Lori Freedman

3
Ambiances Magnétiques AM 157 CD

Recorded over three days, 3 showcases three sets of compositions interpreted by three dynamic trios, whose only constant is Montreal-based clarinetist and bass clarinetist Lori Freedman.

Sounding arcing timbres, harsh spit tones, rhythmic tongue slaps, rotund chalumeau vibrations and moist glissandi, Freedman molds her impressive technique to reflect each situation. However only two parts of this triple header attain the highest score. Most memorable are her five interchanges with the off-kilter folksiness of René Lussier’s guitar and the pulsating crackles of Martin Tétreault’s turntables; as well as her chamber group-like interplay on four tracks with Nicolas Caloia’s thumping bass and Danielle Palardy Roger’s ever-shifting, understated percussion.
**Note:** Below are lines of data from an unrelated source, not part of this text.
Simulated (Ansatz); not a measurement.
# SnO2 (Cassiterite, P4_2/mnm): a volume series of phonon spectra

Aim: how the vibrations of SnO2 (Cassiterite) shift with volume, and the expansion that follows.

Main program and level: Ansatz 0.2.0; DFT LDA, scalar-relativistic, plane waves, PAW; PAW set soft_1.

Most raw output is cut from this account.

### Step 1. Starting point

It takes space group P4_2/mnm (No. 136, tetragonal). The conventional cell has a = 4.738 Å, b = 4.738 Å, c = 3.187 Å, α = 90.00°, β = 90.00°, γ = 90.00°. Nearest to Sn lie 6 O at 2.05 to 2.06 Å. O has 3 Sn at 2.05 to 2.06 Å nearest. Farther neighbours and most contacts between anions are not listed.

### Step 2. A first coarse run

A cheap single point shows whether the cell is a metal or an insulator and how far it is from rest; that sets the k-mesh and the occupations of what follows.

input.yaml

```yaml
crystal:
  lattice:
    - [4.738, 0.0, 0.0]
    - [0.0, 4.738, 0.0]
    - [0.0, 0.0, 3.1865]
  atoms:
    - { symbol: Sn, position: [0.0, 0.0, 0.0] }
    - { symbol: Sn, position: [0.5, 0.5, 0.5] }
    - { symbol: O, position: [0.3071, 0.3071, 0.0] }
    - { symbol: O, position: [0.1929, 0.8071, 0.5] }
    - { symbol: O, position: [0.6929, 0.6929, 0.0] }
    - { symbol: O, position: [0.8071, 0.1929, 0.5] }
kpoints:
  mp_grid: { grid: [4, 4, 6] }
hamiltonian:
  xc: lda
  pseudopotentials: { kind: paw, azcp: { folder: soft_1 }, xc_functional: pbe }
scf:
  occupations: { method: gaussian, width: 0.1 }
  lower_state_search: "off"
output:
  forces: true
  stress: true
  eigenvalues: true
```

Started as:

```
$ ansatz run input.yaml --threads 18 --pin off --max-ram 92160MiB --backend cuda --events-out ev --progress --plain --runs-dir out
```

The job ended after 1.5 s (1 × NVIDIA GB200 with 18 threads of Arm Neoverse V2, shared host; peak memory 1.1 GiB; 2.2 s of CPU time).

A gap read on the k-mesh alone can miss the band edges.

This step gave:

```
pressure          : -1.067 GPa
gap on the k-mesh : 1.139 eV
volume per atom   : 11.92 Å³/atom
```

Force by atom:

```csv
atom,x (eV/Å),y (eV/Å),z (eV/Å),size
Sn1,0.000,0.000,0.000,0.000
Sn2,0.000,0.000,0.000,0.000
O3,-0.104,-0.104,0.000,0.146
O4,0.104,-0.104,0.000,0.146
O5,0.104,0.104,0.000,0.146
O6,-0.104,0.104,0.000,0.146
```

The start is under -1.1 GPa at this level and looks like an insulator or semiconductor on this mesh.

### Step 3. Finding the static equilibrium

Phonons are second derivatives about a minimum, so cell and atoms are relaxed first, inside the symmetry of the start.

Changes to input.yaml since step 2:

Sweeping, twangy vibrations and kazoo-like squeaks from respectively, Rainer Wiens’ prepared guitar and Jean Derome’s alto saxophone upset the triangular game plan though. Too many reed buzzes and trills contrapuntally piled on top of one another relieved only by reverberating strums weaken those four selections.

But two outta three ain’t bad, with the remaining threesomes superlative. Roger’s rattles and inventions plus Caloia’s blunt string-stopping and sawing deftly fuse with Freedman’s vibrated flutter tones to resolve compositions from atonally to connective, horizontal interaction.

Most protuberant of the triptych meetings are those with Lussier-Tétreault. With the turntable’s shrill whistles, hissing static and metrical scratches bushing against the guitar’s chromatic snaps and crashing rasgueado, the mood is definitely POMO. Utilizing this droll interaction, the clarinetist regularly knits the strands together with mellow vibrated pitches which succinctly complete the tripartite musical impulses.